Nonconformist art
Nonconformist art (aka unofficial art) [неформальне мистецтво; neformalne mystetstvo]. A term for art created in the USSR that, until the period of glasnost and perestroika in the 1980s, did not meet official approval and recognition. The creators of this art did not adhere to the prescribed program of socialist realism formulated at the First All-Union Congress of Soviet Writers in 1934. They did not, however, constitute a movement, nor did they represent one style, ideology, or worldview. In most cases their art was not an expression of political dissent. What unified them was their belief in and insistence on the freedom of creative individual expression. Strictly speaking, nonconformist art was not forbidden as long as it was kept private; when it was shown publicly, however, its creators were often subjected to reprisals and persecution. This state of affairs forced nonconformist artists to work in solitude and without official recognition.
Ukrainian nonconformist art had its beginnings in the Khrushchev ‘thaw’ of the mid-1950s. At that time the socialist-realist framework was widened, and Ukrainian ethnographic and folk-art themes became popular. Artists began exploring hitherto forbidden styles and trends in Western art and Eastern philosophy, as well as Ukrainian art of the 1920s, and developing their individual visions and means of expression. In the 1960s some artists became part of the growing dissident movement, and Opanas Zalyvakha and Stefaniia Shabatura were arrested for their involvement and imprisoned.
Unlike their colleagues in Kyiv and in western Ukraine who signed petitions and attended political trials, the Odesa nonconformists pursued only artistic concerns. In 1967, long before the infamous bulldozing of the exhibition of nonconformist art in Moscow in September 1974, two Odesa artists, Stanyslav Sychov and Valentyn Khrushch, displayed their art outside the Odesa Opera and Ballet Theater. Even though their exhibition lasted only a few hours before it was closed down by the police, it brought artists' disenchantment with officially sanctioned art into the open and made public the distinction between official and nonconformist art.
During the crackdown on the dissident movement in Ukraine in 1965 and again in 1972, nonconformist art went underground. Thereafter, some artists led a double existence, earning a living by creating socialist-realist art while continuing to paint nonconformist works in private.
In 1975 the First Exhibition of Ukrainian Nonconformist Artists was held in Moscow in a private apartment. Of the five participants, Feodosii Humeniuk from Leningrad, Volodymyr Makarenko from Tallinn, Vitalii Sazonov and N. Pavlenko from Moscow, and Volodymyr Strelnikov from Odesa, four had been forced to live and work outside their homelands. In the Second Exhibition of Ukrainian Nonconformist Art, which was held in Moscow in March 1976, 16 artists participated. These exhibitions gave an opportunity for Ukrainian nonconformist artists living in different parts of the USSR to join forces. They could do so only in the Russian capital, however—the only place in the USSR where such a gathering was possible, and where their work would be seen by foreign diplomats and correspondents.

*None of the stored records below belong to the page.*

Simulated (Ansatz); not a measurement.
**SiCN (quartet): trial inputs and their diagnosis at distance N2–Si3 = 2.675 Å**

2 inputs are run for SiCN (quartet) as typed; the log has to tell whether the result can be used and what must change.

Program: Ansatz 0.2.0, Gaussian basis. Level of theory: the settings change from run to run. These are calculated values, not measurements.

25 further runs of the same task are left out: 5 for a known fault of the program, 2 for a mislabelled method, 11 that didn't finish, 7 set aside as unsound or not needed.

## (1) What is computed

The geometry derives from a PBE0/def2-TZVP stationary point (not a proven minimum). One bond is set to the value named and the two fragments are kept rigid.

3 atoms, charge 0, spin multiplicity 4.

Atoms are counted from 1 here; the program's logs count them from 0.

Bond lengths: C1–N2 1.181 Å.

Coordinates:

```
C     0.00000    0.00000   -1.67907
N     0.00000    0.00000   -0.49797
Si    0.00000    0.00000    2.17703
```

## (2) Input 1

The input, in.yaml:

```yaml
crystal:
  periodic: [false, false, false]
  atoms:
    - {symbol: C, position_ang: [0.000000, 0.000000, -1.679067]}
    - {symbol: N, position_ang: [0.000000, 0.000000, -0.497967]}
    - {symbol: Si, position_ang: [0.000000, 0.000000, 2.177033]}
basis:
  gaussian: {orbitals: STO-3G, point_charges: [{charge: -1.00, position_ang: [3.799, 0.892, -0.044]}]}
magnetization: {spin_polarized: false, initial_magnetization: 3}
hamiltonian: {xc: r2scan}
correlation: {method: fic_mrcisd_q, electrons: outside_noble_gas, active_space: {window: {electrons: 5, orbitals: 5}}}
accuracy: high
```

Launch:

Works by some Ukrainian nonconformist artists eventually made their way to the West, as did three of the artists themselves (Volodymyr Strelnikov, Volodymyr Makarenko, Vitalii Sazonov). The first traveling group exhibition of such art in the West was organized by the Ukrainian American Ihor Ciszkewych and mounted in Munich, London, New York, Cleveland, and Washington, DC, in 1979–80. A second exhibition was organized by Daria Zelska-Darewych in Toronto in 1982, and traveled to Winnipeg, Chicago, Detroit, Cleveland, and New York. This show included works done by V. Makarenko, V. Sazonov, Anton Solomukha, and V. Strelnikov in the USSR and after their emigration to the West, and its opening was attended by three of the artists.
Ukrainian nonconformist artists who remained in the USSR were unable to exhibit their work publicly until the early 1980s. At that time shows by some more prominent nonconformists, such as Ivan Marchuk, were sponsored by official organizations, such as the Writers' Union of Ukraine. By 1987 many unofficial artists had been invited to exhibit in alternative spaces. By 1988 many of them, including Feodosii Humeniuk and Marchuk, had been accepted as members by the Union of Artists of Ukraine. Articles about Opanas Zalyvakha and Volodymyr Loboda as well as others appeared in the official press. Because national exhibitions organized by the Union of Artists since the late 1980s have included artworks which formerly would have been labeled decadent, the distinction between official and nonconformist art became blurred and has ceased to exist.